The public debate about privacy law grows: how best to protect privacy without undermining freedom of speech? MICHAEL HART reflects on the latest developments.
The issue of the scope of privacy law has been making regular front-page headlines, with the use of Parliamentary privilege to overcome a High Court privacy injunction being a lightning rod for extensive public debate. This controversy followed hot on the heels of the European Court of Human Rights (ECHR) decision in the case of Mosley v United Kingdom1 and the publication, on 20 May 2011, of the Report of the Committee on Super-Injunctions set up by the Master of the Rolls, Lord Neuberger of Abbotsbury.
European countries such as France and Italy have long had strong legal privacy protections which have restricted press disclosures about powerful people. In stark contrast, in the USA the First Amendment affords the press great freedom. In between these two conflicting traditions, for many years the English courts had declared there to be no general privacy right, inching their way forwards through the development of the equitable remedy of breach of confidence. The incorporation of the European Convention on Human Rights into English law by the Human Rights Act 19982, bringing with it the Article 8 right to respect for private and family life, changed the UK privacy landscape.
The English courts, unused to a general privacy law, have had to address the often difficult question of how to balance the Article 8 privacy right with the counter-balancing Article 10 right to freedom of expression. There is no very clear guidance on this balance, barring non-binding case law in other countries and a relatively small number of ECHR decisions. As both the Article 8 and 10 rights can be abused and cause serious harm if a careful balance between them is not achieved, where that balance lies is an important issue in an online world in which personal privacy faces growing intrusion.
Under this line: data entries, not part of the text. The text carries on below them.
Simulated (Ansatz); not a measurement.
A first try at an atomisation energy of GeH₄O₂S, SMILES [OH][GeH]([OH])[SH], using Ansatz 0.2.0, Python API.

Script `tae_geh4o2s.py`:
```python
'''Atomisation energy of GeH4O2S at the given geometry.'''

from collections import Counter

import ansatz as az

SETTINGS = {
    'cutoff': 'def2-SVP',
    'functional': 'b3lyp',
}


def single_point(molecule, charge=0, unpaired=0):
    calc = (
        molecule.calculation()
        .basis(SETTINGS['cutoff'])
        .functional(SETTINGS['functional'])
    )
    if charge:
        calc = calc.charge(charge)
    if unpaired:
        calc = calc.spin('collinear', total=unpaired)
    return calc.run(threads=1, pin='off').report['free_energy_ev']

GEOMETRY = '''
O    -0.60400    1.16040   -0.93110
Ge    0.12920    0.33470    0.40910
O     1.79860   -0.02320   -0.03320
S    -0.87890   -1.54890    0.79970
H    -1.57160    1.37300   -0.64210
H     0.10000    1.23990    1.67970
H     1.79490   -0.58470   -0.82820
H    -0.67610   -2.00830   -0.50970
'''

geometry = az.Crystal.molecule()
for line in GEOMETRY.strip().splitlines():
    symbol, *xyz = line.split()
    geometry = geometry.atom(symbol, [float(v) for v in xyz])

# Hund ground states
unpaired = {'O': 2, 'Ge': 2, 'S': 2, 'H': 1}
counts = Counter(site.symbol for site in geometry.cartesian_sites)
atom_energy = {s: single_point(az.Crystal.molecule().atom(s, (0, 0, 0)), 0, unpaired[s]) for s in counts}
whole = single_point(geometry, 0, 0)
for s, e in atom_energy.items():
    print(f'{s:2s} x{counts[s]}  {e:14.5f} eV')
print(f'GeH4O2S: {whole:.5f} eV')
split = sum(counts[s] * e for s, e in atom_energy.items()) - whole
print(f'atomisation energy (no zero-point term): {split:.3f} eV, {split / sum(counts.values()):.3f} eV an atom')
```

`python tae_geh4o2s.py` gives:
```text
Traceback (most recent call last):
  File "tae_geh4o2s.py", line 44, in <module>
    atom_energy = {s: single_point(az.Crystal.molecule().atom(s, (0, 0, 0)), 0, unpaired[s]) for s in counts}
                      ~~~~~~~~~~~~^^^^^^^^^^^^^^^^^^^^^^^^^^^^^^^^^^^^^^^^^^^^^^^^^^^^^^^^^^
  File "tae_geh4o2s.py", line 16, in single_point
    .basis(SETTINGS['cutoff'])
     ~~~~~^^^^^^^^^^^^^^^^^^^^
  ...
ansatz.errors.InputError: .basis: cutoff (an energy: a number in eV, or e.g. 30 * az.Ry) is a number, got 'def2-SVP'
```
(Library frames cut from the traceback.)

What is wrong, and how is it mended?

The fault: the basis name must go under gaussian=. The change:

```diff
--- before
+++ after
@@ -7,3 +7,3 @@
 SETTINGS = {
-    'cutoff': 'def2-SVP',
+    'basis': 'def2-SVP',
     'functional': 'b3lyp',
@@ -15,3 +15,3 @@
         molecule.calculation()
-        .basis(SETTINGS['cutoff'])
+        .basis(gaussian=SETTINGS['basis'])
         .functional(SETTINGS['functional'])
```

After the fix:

After a number of successful privacy actions involving celebrities such as Naomi Campbell, Michael Douglas and Catherine Zeta-Jones, the floodgates opened wider still when Max Mosley, then the president of the regulatory body for Formula 1, the FIA, succeeded in his High Court action for breach of privacy against the News of the World for its publication of details of his S&M session with four prostitutes. Although Mosley was a public figure filling a powerful position of authority in a major world sport, his colourful extra-marital activities were held to be a private matter which were protected by Article 8 and not overridden by any public interest justification under Article 10.
Some sections of the press expressed great fear about the rich and powerful using the right to private life to stifle justified press enquiry and disclosures. Mosley was equally dissatisfied, partly because he felt that the record £60,000 damages were insufficient deterrent to press intrusion, especially as the difference between his actual and recoverable legal costs left him out of pocket on the action, but mainly because, once publication occurred, the damage had been irrevocably done. Mosley argued that for privacy truly to be respected, the subject of the disclosures should be given the chance to stop the publication by being given prior notice. He asked the ECHR to hold that the UK had violated its positive obligations under Article 8 by failing to impose a legal duty of pre-notification.
The ECHR, despite accepting that there had been a "flagrant and unjustified invasion of the applicant's private life"3, rejected the call for pre-notification, pointing to the "chilling effect" this could have on the press, not only in relation to sensationalist articles but also on political and investigative reporting. It pointed to the protection offered in the UK by the Press Complaints Commission and the availability of civil damages and interim injunctive relief, saying that Convention states enjoy a wide "margin of appreciation" in determining the steps to ensure compliance with the Convention. It also noted that no other Convention state imposes pre-notification. Mosley is requesting referral of the case to the Grand Chamber for review, but such requests are accepted only on an exceptional basis.
The ECHR decision was welcomed by the press, but the growth in the number of privacy injunctions still caused great concern. The report of the Committee on Super-Injunctions, which was published a few days after the Mosley decision, focused on procedural matters rather than making recommendations for substantive reform of the law, which it left to Parliament and the courts.
The report affirms that the principle of open justice is a fundamental constitutional principle, and although derogations are permitted, this must only be where strictly necessary for the administration of justice with such derogations being as narrow as possible consistent with achieving their aim. The report supports the existence of 'super-injunctions', which prevent even the existence of the order and proceedings from being reported, and the more common anonymised injunctions, which prohibit the identification of parties to the proceedings in question. It points out that there have only been two 'super-injunctions' granted since the John Terry4 case in 2010 and that increasing numbers of injunctions are being set aside on appeal. Such injunctions, the report concludes, should be kept under review once granted to avoid the risk of them becoming permanent.
The report proposes the issuing of Practice Guidance on the application procedure for injunctions in order to clarify what orders may be sought and in what circumstances. It stresses that only very rarely should advance notice of such applications not be given to media organisations likely to be affected by the order. The report asks that consideration be given to the feasibility of collecting data on interim injunctions for annual publication to identify significant future trends. However, it rejects the creation of a fast-track appeals process, saying that expedition of appeals can already be sought under the existing framework. The report rejects the idea that specialist judges should hear all applications, proposing instead that specialist judges provide training to non-specialists likely to hear these applications.
Finally the report addresses Parliamentary privilege, pointing out that although Parliamentary debate and Hansard reports enjoy an absolute privilege, there is no judicial decision on whether the qualified privilege the law provides to good faith and non-malicious media summaries of Parliamentary proceedings extends to reports which intentionally have the effect of frustrating a court order.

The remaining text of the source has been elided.